Westhoff v. Kerr SS Co., Inc.

Annotate this Case

219 N.J. Super. 316 (1987)

530 A.2d 352


Superior Court of New Jersey, Appellate Division.

Submitted February 24, 1987.

Decided August 13, 1987.

*318 Before Judges O'BRIEN and LANDAU.

David S. Rudenstein, attorney for appellant.

Montano, Summers, Mullen, Manuel & Owens, attorneys for respondents Michael A. Ferrara, Jr. and Ferrara and Waldman, P.C. (Arthur Montano, of counsel; John H. Osorio, on the brief).

Fratto, Alessi, Abbott & Fitchett, attorneys for respondents Kerr Steamship Co., Inc.: Richard Motta (Frederick F. Fitchett, III, on the brief).

Archer & Greiner, attorneys for respondents Mel P. Barkan and Brauner, Baron, Rosenweig, Kligler, Sparber and Baron (Robert T. Egan and Ellen M. Goering, on the brief).

The opinion of the court was delivered by LANDAU, J.S.C. (temporarily assigned).

This is an appeal by Marlene Westhoff (Marlene), plaintiff in a malicious prosecution action in which summary judgment was awarded to the defendants, Kerr Steamship Co., Inc. (Kerr), Richard Motta (Motta), Michael A. Ferrara, Jr., Esq. (Ferrara); Ferrara and Waldman, P.C. (F & W), Mel P. Barkan, Esq. (Barkan), and Brauner, Baron, Rosenweig, Kligler, Sparber & Baron, Esqs. (B, B, R, K). Marlene appeals also from earlier rulings which denied her requests for financial disclosure and to pierce the attorney-client privilege asserted by the attorney defendants.

The present matter arises out of a prior action, in which appellant had been joined as a defendant together with her husband John Westhoff (John). There Kerr sought recovery of funds embezzled by John in a fraudulent scheme. That suit *319 was later settled by John, but the underlying embezzlement resulted in his federal conviction.

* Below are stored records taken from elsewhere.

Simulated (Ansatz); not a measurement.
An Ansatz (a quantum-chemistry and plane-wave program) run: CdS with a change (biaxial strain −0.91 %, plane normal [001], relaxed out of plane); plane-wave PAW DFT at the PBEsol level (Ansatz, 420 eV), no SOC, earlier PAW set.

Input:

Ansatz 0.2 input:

The embezzlement was brought to light in March 1982 as the result of an investigation conducted by Motta, who is an officer of Kerr, and Lee Joiner (now deceased), Kerr's risk management consultant. Barkan and his law firm B, B, R, K participated as attorneys for Kerr, but the New Jersey lawsuit was handled by Ferrara and his firm, F & W. It appears uncontested that the investigation included an interview with a Kerr employee named William P. Hale who confessed to being involved in the scheme, implicating John. Hale made a statement, recorded by a certified shorthand reporter. According to certifications filed in the present matter, he also made oral statements to Joiner, Barkan and Motta on the same occasion, asserting his belief that Marlene had to be aware of what was happening. This asserted oral portion of the Hale statements did not surface during the underlying litigation, including Marlene's motion for summary judgment, which was granted without opposition. Among the facts mentioned by Hale were the substantial lifestyle of the Westhoffs, coupled with John's heavy gambling at Atlantic City casinos. Prior to institution of the underlying action, it was undisputed that John told Motta that he discussed his personal and business activities with Marlene, and confirmed the substantial lifestyle. This was also a subject of Joiner's investigation.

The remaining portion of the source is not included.